Interaction between global stores and `bar.sync`

Question

Suppose I have some PTX that looks like this:

st.global.v4.b32 ...
bar.sync

I know that bar.sync will block execution until the st.global.v4.b32 is visible to all threads in the block. My question is: how long does it take until global stores are visible?

In general, global memory stores are "fire and forget": after store instructions hit the store buffer, threads can continue executing while the store buffer asynchronously commits data to global memory.

At what point in the global memory store operation does bar.sync allow threads to continue execution? Is it:

• Once data hits the store buffer?
• Once data hits L1 cache?
• Once data hits L2 cache?
• Once data hits DRAM?

In other words, what is the latency of a global memory store followed by bar.sync?

Edit: I am asking in the context of A100 and H100 specifically.

Answer 1

how long does it take until global stores are visible?

How long is a piece of string?
As you already write in your question, it depends on the cache your data lands in. Unless it is evicted, data will stay in the L1 cache and so on throughout the cache hierarchy.

bar.sync is a __syncthreads() and works on a block level, i.e. on a single multiprocessor.
If you are lucky the __syncthreads() can be very fast, it depends on the writes between successive syncs.

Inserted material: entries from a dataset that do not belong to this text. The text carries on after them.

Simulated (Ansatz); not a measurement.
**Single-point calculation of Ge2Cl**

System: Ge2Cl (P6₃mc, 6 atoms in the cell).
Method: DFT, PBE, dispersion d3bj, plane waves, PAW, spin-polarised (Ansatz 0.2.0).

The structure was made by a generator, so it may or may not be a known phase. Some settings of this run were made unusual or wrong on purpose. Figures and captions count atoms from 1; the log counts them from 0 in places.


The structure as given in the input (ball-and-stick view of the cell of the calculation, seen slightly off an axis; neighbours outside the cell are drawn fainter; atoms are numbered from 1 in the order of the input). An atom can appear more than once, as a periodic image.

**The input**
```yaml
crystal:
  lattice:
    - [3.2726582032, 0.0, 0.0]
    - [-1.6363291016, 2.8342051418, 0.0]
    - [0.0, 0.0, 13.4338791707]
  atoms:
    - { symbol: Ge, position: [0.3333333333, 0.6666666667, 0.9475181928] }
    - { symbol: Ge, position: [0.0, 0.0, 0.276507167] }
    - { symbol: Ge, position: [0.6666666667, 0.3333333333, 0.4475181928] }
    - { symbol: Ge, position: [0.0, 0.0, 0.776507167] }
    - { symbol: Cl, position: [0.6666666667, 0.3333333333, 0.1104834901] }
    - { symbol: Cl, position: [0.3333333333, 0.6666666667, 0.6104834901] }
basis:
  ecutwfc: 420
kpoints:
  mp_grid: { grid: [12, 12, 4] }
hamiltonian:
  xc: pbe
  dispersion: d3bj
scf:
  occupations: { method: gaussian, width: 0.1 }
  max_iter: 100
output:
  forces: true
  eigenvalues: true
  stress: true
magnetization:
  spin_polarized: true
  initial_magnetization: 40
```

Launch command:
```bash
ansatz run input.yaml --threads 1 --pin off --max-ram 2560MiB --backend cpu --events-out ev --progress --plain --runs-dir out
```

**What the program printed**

A somewhat recent paper for Ampere: Demystifying the Nvidia Ampere Architecture through Microbenchmarking details the time it takes to execute common instructions on Ampere. For Hopper, see: Benchmarking and Dissecting the Nvidia Hopper GPU Architecture

They list:

Location	Ampere (paper1)	Ampere (paper2)	Hopper (paper2)
Global memory	290	466	479
L2 cache	200	262	263
L1 cache	33	38	41
Shared Memory (ld/st)	23/19	?/29	?/29

My own experience lines up more with paper1 than with paper2.

If you have access to such a machine, you can easily time it yourself using the following code:

__device__ uint64_t GetGlobalClock() { //volatile + memory to prevent reordering
    //return clock64();
    uint64_t start;
    //do not use clock32!!, this is very slow.
    asm volatile("mov.u64 %0, %%clock64;" : "=l"(start) :: "memory");
    //asm volatile("mov.u64 %0, %%clock64;" : "=l"(start));
    return start;/**/
}

__global__ void TimeSync(int* data, int musthave) { //parameter to trick the optimizer
    //do init
    __syncthreads(); //wait for stuff to stabilize
    for (auto r = 0; r < 5; r++) { //always run a loop, the first run always  takes > 500 cycles.
        const auto StartTime = GetGlobalClock();
        data[threadIdx.x] = musthave * r;    
        __syncthreads();
        const auto EndTime = GetGlobalClock();
        if (threadIdx.x < 32) {
            printf("data[%i] = %i, Time = %i cycles\n", threadIdx.x, data[threadIdx.x], int(EndTime - StartTime));
        }
    }
}

This will measure L1 latency.
You have to ensure eviction from L1 if you want to measure L2 latency, etc.

On my machine, an RTX 3070, I get:

...
data[25] = 20, Time = 43 cycles
data[26] = 20, Time = 43 cycles
data[27] = 20, Time = 43 cycles
...

So 33 cycles for the L1 write plus 8 cycles for the __syncthreads() plus 2 cycles for the clock64().

If you want your threads to line up, but don't want to incur waits due to memory latency, you can perhaps use a spin-wait loop?

__shared__ uint32_t arrive_barrier;
atomicAnd(&arrive_barrier, 0);
constexpr auto blockwarps = 32; 
constexpr auto arrive_mask = -1u >> (32 - blockwarps);
//do work
const auto warpid = threadIdx.x / 32;
while (atomicOr(&arrive_barrier, 1u << warpid) != arrive_mask) {
    __nanosleep(1);
}

Obviously, this will only ensure memory safety with regards to shared mem.